Bitcoin dropped below $88,000 after daily transaction fees on Solana jumped to $37.5 million, a pattern that has appeared ahead of previous Bitcoin pullbacks.
Bitcoin fell under the $88,000 level on January 25, 2026, following a surge in Solana network fees and renewed whale activity on Binance.
The decline has attracted attention because similar spikes in Solana fees have preceded past Bitcoin corrections. This has revived discussion around whether intense activity on one blockchain can serve as an early indicator of wider market stress.
Solana Fee Surge and Whale Movements Preceded the Decline
On chain data from January 24 and 25 highlighted two developments that aligned with Bitcoin’s slide from near $90,000. First, large investors transferred roughly 2,000 BTC to Binance on January 21. According to analyst Taha, such exchange inflows have historically been linked to distribution phases or positioning ahead of selling, though they do not always result in immediate price drops.
The second and more significant factor was a sharp rise in Solana transaction fees, which reached approximately $37.5 million on January 24.
This event closely mirrors activity seen on October 10, 2025, when Solana fees climbed to about $37 million while Bitcoin was trading near $114,000. In the weeks that followed, Bitcoin declined by roughly 27 percent.
Taha explained that these fee surges usually reflect peak network usage, often driven by automated trading systems and heavy leverage in decentralized finance. Such conditions can point to an overheated market.

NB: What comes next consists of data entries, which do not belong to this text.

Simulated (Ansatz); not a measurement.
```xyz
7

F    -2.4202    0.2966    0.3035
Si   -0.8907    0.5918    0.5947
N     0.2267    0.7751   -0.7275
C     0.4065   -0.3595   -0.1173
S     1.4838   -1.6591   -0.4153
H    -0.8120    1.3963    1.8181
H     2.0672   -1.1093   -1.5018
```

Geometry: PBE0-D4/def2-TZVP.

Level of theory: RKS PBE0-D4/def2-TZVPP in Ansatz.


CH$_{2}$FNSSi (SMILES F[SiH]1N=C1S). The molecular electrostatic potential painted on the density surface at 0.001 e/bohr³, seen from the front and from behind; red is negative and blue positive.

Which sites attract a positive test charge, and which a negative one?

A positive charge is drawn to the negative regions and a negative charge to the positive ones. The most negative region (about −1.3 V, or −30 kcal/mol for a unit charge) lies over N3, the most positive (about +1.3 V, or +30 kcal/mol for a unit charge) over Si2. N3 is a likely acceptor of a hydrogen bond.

Although rising fees can appear bullish, Solana’s fee patterns have frequently signaled upcoming Bitcoin corrections in the past, the analyst noted.
Market Reaction Shows Orderly Selling and Leverage Cleanup
At the time of writing, Bitcoin was trading just below $88,000 after briefly falling to around $86,000 in the previous 24 hours. The asset is down more than 5 percent over the past week and close to 17 percent on a yearly basis.
The move lower also weighed on altcoins. Tokens such as Sui, Arbitrum, Cardano, and Ethena posted losses, while Ethereum slipped below $2,900. Solana declined by more than 2.5 percent at one point, signaling a broader reduction in risk appetite across major cryptocurrencies.
Additional macro insight came from XWIN Research Japan. Analysts there pointed to growing political uncertainty in the United States, including an increased risk of a government shutdown ahead of the January 30 funding deadline, combined with a low liquidity environment.
They reported that roughly $170 million in long positions were liquidated within an hour, driven primarily by derivatives markets rather than spot selling. Open interest, estimated at about $28.4 billion, remains well below late 2025 peaks, suggesting leverage had already been reduced before the latest decline.
Overall, the data suggests the market is responding to concentrated activity and the unwinding of leverage. Once again, a spike in Solana fees has appeared alongside a Bitcoin pullback, not as a direct cause.